JIMMIE DURHAM
MEDIA RELEASE
JIMMIE DURHAM
Exhibition at the Pori Art Museum, 5th September – 26th October 1997
Jimmie Durham – sculptor and painter, performance artist, poet, and essayist – has been one of the central innovators of contemporary visual expression since the mid-1980s. His list of exhibitions, performances, and texts is extensive; he has participated in the IX Documenta in Kassel and the Whitney Biennial, and his significant poetry book Columbus Day was published in 1983, followed by the essay collection Certain Lack of Coherence in 1993. Phaidon Press in London published a monograph covering Durham’s thirty-year career in 1995.
Jimmie Durham was born in 1940 in Arkansas, Nevada, into the Cherokee Indian Susi clan. In his youth, he worked on farms in the central southern United States, in Oklahoma, Texas, and New Mexico, as a horse breaker and trainer. Later, he “went mad and served in the navy,” which took him to North and South Vietnam: “Our job was to start a war.” After being discharged from military service, he returned to the United States. Self-ironic, he mentions that he started doing “various things that others called art.” Through a series of coincidences, he moved to Geneva, where he studied at the Ecole des Beaux-Arts de Genève.
However, in the early 1970s, his social criticism led him to take on the role of an activist in the U.S. Indian civil rights movement. In this role, he was involved in the fierce 1973 Wounded Knee clashes between government forces and the indigenous population. Until the 1980s, he worked in the American Indian Movement and its central administration. As a representative of the Native Americans at the UN, he pioneered the founding and leadership of the International Indian Treaty Council.
In the early phase of his artistic career in the 1970s, Jimmie Durham was the founder and leader of the Foundation for the Community of Artists, and he also illustrated children’s books that promoted inter-racial connections. After serving as the editor of Art & Artists magazine published in New York, he worked as a freelance critic for numerous international art magazines.
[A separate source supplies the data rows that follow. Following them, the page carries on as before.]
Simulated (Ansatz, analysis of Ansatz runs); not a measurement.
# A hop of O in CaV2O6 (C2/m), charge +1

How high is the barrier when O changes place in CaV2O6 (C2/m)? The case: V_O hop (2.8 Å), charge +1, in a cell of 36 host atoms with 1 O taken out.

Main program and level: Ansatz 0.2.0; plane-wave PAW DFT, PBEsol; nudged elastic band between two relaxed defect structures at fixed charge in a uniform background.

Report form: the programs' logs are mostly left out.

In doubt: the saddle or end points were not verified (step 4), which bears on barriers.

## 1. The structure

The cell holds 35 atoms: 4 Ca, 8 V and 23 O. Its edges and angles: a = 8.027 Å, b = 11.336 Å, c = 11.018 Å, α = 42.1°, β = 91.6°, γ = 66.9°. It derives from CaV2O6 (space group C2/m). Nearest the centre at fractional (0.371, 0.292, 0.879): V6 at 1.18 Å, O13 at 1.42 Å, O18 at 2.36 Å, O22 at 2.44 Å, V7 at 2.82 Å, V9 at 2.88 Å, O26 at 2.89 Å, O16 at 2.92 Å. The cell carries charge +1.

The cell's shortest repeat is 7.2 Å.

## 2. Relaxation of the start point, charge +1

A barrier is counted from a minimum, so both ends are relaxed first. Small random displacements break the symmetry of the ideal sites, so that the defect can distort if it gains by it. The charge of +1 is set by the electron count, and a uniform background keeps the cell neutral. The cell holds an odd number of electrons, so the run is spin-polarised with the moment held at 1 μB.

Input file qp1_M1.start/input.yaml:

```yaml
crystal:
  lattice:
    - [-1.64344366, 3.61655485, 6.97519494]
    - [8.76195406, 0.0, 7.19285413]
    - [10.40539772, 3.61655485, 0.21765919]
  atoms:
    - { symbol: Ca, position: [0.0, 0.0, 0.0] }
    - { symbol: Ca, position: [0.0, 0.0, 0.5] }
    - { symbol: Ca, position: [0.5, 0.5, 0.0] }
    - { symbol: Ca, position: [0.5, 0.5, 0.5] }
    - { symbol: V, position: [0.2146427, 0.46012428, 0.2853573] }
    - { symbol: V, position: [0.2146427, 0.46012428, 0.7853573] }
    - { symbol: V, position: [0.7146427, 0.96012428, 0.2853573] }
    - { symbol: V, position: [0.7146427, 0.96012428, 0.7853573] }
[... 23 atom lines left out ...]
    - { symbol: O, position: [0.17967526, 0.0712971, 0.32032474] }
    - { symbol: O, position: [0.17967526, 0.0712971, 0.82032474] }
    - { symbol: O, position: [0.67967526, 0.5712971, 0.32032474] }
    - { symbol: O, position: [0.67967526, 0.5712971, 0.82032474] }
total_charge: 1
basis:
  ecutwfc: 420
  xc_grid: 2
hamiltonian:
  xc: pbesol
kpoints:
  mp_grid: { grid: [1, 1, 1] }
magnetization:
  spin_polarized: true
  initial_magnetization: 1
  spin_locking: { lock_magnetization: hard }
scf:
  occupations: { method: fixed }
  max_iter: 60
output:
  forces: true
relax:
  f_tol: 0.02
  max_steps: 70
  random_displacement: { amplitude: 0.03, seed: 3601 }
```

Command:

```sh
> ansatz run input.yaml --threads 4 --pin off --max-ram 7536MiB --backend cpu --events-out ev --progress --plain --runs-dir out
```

As a poet and essayist, Jimmie Durham naturally blends literary and visual expression in his works, sharply and insightfully. As a postmodern ‘wild’ artist, he doesn’t consider himself capable of, nor interested in, creating ‘high art,’ but has defined his sculptures as ‘neo-primitivist new conceptualism.’ Technically, his works are endearingly awkward, often constructions made from found materials and assemblages resembling ethnographic displays that, through wordplay, poetry, and political satire, reveal colonial aspects of Western culture.
Jimmie Durham participated in the 1996 exhibition and publishing project Strangers in the Arctic by the Pori Art Museum and the exhibition exchange center FRAME, contemplating the conditions of cultural identity in the coldest regions of the Earth, in Russia’s Yakutia. Durham’s ‘center of the world’ was defined during this trip by a corner of a general store window in Yakutsk. However, from the other side of the coin, the artist’s stories of a large evil cat hypnotizing a space-faring girl or Nikola, an Evenki scientist, inevitably evoke the grim fate of indigenous peoples, following their subjugation and defeat in the face of the dominance of the majority population.
At the Pori Art Museum in 1997, Jimmie Durham’s center of the world is a sacred tree in Chalma, Mexico. According to tradition, pilgrims must walk there, and turning back or abandoning the journey is dangerous, as it could turn one into stone. Therefore, it is particularly courteous to kick a stone towards Chalma, as it might be the soul of a lost traveler. Upon reaching the sacred tree, the stone might return to humanity.
The exhibition shows the best route from Pori to Chalma. The press conference for the exhibition will be held on Friday, 5th September 1997 at 12:00. Welcome!
Jimmie Durham will be available for meetings at the Pori Art Museum from 2nd to 5th September 1997. For inquiries, please call +358 2 621 1080, fax +358 2 621 1091, or email marketta.seppala@pori.fi.
Jimmie Durham’s exhibition brings together many of the ideas raised in the museum’s previous exhibition Samaa maata – Samma land – Side by Side, which presented artists from Finnish ethnic groups. The second part of the exhibition, focusing on cultural history, will be shown at the Satakunta Museum, featuring room interiors and spatial works.